Customer churn is a big challenge for Regork Telecom—it means losing revenue and spending more to replace customers. Keeping existing customers is not only cheaper but also better for business, so it’s important to figure out why people leave.
I focused on customer tenure and monthly charges to find patterns tied to churn. Using data analysis and predictive models, I looked at what influences churn and built tools to spot customers most at risk.
This analysis shows how Regork can reduce churn by focusing on customers with short tenure or high monthly charges. Acting on these insights will help improve retention, keep customers happy, and protect revenue.
The packages you need to load/install are:
# Load libraries
library(tidymodels)
library(tidyverse)
library(kableExtra)
library(vip)
The dataset needed for this is:
# Load the dataset
data <- read_csv("customer_retention.csv")
data %>%
ggplot(aes(x = Status)) +
geom_bar(fill = "steelblue") +
labs(title = "Customer Churn Distribution", x = "Status", y = "Count")
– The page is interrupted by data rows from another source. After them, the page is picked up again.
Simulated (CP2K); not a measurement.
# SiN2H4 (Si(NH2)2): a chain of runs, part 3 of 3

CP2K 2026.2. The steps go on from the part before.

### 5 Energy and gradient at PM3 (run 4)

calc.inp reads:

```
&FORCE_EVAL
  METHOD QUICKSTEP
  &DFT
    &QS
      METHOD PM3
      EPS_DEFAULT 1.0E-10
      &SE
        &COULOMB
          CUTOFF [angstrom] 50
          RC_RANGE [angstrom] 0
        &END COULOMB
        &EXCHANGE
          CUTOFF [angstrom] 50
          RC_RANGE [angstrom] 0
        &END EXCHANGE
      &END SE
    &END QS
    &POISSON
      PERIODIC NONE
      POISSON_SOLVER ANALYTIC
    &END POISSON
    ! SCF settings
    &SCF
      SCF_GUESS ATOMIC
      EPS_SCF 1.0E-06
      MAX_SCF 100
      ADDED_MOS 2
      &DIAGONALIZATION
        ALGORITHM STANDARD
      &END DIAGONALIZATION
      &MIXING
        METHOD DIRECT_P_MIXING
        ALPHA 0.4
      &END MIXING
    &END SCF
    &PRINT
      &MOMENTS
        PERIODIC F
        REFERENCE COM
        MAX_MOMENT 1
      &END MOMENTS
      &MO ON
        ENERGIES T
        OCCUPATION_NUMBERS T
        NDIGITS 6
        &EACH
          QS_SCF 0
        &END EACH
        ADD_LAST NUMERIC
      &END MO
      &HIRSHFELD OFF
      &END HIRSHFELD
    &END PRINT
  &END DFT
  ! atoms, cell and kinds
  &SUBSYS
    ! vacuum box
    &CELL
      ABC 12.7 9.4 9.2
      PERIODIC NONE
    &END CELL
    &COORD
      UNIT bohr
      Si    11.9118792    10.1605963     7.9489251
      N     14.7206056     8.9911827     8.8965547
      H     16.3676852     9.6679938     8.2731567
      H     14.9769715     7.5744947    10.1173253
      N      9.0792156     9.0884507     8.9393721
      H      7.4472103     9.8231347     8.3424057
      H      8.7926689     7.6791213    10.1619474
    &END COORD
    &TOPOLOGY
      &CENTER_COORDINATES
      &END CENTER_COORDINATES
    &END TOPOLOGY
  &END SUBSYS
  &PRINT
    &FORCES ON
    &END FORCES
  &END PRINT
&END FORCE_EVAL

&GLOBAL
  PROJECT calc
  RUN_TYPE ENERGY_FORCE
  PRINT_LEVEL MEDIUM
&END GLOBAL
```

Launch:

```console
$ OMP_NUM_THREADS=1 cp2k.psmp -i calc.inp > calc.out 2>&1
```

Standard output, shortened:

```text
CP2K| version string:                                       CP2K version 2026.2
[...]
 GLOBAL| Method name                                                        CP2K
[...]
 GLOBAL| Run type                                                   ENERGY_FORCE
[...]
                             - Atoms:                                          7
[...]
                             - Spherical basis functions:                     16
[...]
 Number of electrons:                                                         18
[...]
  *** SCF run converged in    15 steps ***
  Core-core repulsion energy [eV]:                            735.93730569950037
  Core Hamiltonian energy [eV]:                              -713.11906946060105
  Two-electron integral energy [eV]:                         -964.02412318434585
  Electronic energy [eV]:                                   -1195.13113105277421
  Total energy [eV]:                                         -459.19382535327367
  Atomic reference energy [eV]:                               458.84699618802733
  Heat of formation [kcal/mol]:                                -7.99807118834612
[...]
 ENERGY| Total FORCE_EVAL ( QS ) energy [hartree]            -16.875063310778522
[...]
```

What It Shows: The bar chart shows that a majority of customers are retained (“Current”), while a smaller percentage have churned (“Left”). This baseline provides context for comparing churn trends across other variables.
data %>%
ggplot(aes(x = MonthlyCharges, fill = Status)) +
geom_density(alpha = 0.6) +
labs(title = "Monthly Charges by Customer Status", x = "Monthly Charges", y = "Density")
What It Shows: The density plot indicates that customers who churned (“Left”) tend to have higher monthly charges compared to retained customers. This suggests that pricing may play a role in customer dissatisfaction and churn.
data %>%
ggplot(aes(x = Tenure, fill = Status)) +
geom_histogram(binwidth = 5, position = "dodge", color = "black") +
labs(title = "Tenure Distribution by Customer Status", x = "Tenure (Months)", y = "Count")
What It Shows: The histogram reveals that churned customers are more likely to have shorter tenures compared to retained customers. This suggests that customers may leave early if their needs or expectations are not met.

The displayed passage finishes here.